Corrected: A wording error in an earlier version of this story incorrectly implied that the Wisconsin test would have a high passing rate.
A handful of states are gradually adopting licensing tests that measure aspiring elementary teachers’ ability to master aspects of what’s arguably their most important task: teaching students to read.
In the most recent example of what appears to be a slow but steady push, Wisconsin became the latest state to adopt a rigorous, stand-alone test of elementary teachers’ knowledge of the science of reading. Though such efforts to improve the quality of reading instruction generally have been pushed by a fairly small network of constituents, those proponents say that updating licensing exams is one of the few ways states can ensure that reading-instruction skills are taught in teacher training.
“I think it’s definitely increased attention to the need to cover this content in a more consistent way,” said Louise Spear-Swerling, a professor in the department of special education and reading at Southern Connecticut State University, in New Haven. The state adopted neighboring Massachusetts’ reading test in 2009.
“It’s only one piece of what we need to do to prepare teachers well,” Ms. Spear-Swerling said. “It’s not a cure-all. It does not measure how well a teacher translates content into practice. But it’s an important piece, because it’s foundational knowledge teachers need to have.”
Impact on Preparation
Historically, elementary-licensure tests have measured content knowledge across a variety of subjects. Many such exams have not been long or detailed enough to report a separate score for each content area.
In effect, critics say, that has meant a candidate could do poorly in the crucial area of teaching reading but answer enough questions correctly overall to earn a license. That started to change in the late 1990s, when California became the first state whose legislature required elementary teachers to pass a separate test in reading instruction. Massachusetts began to administer such a test for all elementary teachers in 2003, and other states have since followed suit.
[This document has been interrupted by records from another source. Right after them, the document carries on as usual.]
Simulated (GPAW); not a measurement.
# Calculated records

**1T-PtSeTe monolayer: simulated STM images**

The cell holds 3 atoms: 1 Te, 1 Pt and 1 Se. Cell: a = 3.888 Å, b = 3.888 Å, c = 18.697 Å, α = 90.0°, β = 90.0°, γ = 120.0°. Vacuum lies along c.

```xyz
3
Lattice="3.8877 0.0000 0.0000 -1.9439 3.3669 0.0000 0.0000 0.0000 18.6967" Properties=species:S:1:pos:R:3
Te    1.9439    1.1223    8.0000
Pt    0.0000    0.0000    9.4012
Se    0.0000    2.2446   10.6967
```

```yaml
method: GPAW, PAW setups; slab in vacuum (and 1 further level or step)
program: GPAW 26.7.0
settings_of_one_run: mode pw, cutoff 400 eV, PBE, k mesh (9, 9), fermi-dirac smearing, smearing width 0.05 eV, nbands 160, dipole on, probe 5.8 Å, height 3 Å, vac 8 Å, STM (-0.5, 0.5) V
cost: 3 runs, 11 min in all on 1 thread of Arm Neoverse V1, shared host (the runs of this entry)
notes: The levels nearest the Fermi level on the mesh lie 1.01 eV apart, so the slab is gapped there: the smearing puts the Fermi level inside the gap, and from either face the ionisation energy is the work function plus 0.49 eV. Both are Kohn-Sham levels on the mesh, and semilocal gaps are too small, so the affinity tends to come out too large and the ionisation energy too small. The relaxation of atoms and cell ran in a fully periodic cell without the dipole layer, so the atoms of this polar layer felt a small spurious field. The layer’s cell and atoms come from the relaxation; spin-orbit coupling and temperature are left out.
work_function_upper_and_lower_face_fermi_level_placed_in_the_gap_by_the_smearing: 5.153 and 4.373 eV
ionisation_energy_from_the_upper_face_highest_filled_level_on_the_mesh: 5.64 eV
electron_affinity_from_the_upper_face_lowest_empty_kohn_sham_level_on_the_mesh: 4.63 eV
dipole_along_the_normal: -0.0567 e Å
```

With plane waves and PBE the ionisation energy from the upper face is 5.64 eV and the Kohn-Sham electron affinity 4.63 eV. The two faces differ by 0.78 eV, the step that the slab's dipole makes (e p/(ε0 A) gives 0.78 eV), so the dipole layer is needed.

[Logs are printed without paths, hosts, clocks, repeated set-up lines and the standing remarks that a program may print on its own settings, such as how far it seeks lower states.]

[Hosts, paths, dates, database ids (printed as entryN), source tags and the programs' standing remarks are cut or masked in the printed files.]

The recently adopted Wisconsin test originated in Massachusetts. Its content was largely shaped by Sandra Stotsky, a former official in the state education department and later a member of the state board of education. The exam emphasizes teacher knowledge of the five crucial aspects of reading instruction outlined in the 2000 National Reading Panel report. Those components include phonics, phonemic awareness, vocabulary, comprehension, and fluency.
Ms. Stotsky, a professor of education reform at the University of Arkansas, in Fayetteville, has since served as an unpaid consultant to groups interested in adopting the exam in their states, including Connecticut and Wisconsin.
In Wisconsin, the test was recommended by a task force headed by Gov. Scott Walker, a Republican, and state schools Superintendent Tony Evers, a Democrat. It was included in a recently passed education law that features a reading agenda as well as changes to teacher-evaluation policies.
The idea had been in the air for some time. Concerned with stagnant reading scores on the National Assessment of Educational Progress, the Wisconsin chapter of the International Dyslexia Association and the Wisconsin Reading Coalition had spent much time trying to drum up interest among state constituents without much success, said Pam Heyde, a private reading tutor who worked with the groups.
“We heard numerous things, all amounting to variations on avoiding the problem, so we decided we had to go around all these roadblocks” through legislation, she said.
A proposal was introduced as early as 2009, but it was only after the Statehouse tilted to Republicans that it garnered enough support to pass, including the votes of some Democratic lawmakers.
Experts in states that have already adopted similar exams say they have helped address one long-standing problem: inconsistent reading instruction across education schools.
“It’s really important that you have systemic coverage of the content, and that’s one of the things the test is helping to promote,” said Southern Connecticut State’s Ms. Spear-Swerling, who sat on the state panel that recommended the test in that state. “It’s directing people’s attention to resources that have been out there for a long time.”
It’s not yet clear how the policy will play out in Wisconsin.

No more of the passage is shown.